Question

How do you solve $\log (5x + 2) = \log (2x - 5)$?

Answer 1

Hint:Equate the argument of logs on both sides. To solve this question, the first thing we will do is to equate the arguments of both the log. So, $5x + 2 = 2x - 5$. Now, we will solve this equation for x as it only has one single variable. This step will give us the value of $x = \dfrac{{ - 7}}{3}$ which will be the final solution of $\log (5x + 2) = \log (2x - 5)$.

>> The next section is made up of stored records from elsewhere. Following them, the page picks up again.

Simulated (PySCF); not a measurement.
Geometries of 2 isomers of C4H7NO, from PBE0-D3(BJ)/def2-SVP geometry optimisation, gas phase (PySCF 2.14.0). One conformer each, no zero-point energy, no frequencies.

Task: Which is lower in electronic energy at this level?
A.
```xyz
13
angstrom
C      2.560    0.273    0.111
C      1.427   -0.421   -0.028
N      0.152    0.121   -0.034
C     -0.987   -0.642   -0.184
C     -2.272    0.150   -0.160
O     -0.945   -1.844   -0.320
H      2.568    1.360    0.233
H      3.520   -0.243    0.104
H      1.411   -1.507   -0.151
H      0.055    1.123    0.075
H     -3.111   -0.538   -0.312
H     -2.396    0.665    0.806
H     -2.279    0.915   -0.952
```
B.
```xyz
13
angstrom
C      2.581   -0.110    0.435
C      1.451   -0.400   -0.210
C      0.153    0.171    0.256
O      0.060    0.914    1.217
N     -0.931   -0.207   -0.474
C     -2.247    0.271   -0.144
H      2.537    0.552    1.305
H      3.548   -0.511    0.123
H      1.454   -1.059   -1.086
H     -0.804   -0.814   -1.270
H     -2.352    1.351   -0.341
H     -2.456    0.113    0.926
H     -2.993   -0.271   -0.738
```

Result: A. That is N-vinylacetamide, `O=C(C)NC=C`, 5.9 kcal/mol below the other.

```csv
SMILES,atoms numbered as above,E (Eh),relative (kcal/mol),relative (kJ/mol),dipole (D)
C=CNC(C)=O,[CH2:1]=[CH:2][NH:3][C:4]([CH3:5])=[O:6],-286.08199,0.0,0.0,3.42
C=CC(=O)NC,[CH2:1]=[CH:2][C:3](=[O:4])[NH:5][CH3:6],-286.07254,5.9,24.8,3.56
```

Complete step by step solution:
The given equation we have is $\log (5x + 2) = \log (2x - 5)$
Now, let’s consider
$a = 5x + 2$
And
$b = 2x - 5$
So, we can rewrite the given equation as:-
$
\log (5x + 2) = \log (2x - 5) \\
\Rightarrow \log a = \log b \\
$
We can now see that, both the LHS and RHS side have logs on both sides.
And since log is the only term on both the sides a must be equal to b.
Hence, if we equate the two terms we will get:-
$
a = b \\
\Rightarrow 5x + 2 = 2x - 5 \\
$
Now, subtracting 2 both the sides we will get:-
$
5x + 2 = 2x - 5 \\
5x + 2 - 2 = 2x - 5 - 2 \\
5x = 2x - 7 \\
$
To simplify further, we will subtract 2x on both the sides, we will get:-
$
5x - 2x = 2x - 2x - 7 \\
$
Now, we will divide each side by 3, we will get:-
$
\dfrac{{3x}}{3} = \dfrac{{ - 7}}{3} \\
\Rightarrow x = \dfrac{{ - 7}}{3} \\
$
Therefore, we can conclude that $x = \dfrac{{ - 7}}{3}$.
Solution of $\log (5x + 2) = \log (2x - 5)$is$x = \dfrac{{ - 7}}{3}$.
Now, to check whether this solution is correct or not, we will put $x = \dfrac{{ - 7}}{3}$in $\log (5x + 2) = \log (2x - 5)$.
So,
$
\log (5x + 2) = \log (2x - 5) \\
\Rightarrow \log \left( {5 \times \dfrac{{ - 7}}{3} + 2} \right) = \log \left( {2 \times \dfrac{{ - 7}}{3} -
5} \right) \\
\Rightarrow \log \left( {\dfrac{{ - 35}}{3} + 2} \right) = \log \left( {\dfrac{{ - 14}}{3} - 5} \right)
\\
\Rightarrow \log \left( {\dfrac{{ - 35 + 6}}{3}} \right) = \log \left( {\dfrac{{ - 14 - 15}}{3}} \right)
\\
\Rightarrow \log \left( {\dfrac{{ - 29}}{3}} \right) = \log \left( {\dfrac{{ - 29}}{3}} \right) \\
\therefore LHS = RHS \\
$
Hence, our answer is correct.

Note: Arguments of both the logs are equated only because the question had only log terms. If any one side had 1 or more than 1 term extra, then we would not have done this step. In those cases, we would have simplified the question more to get a more step and solve the question from there.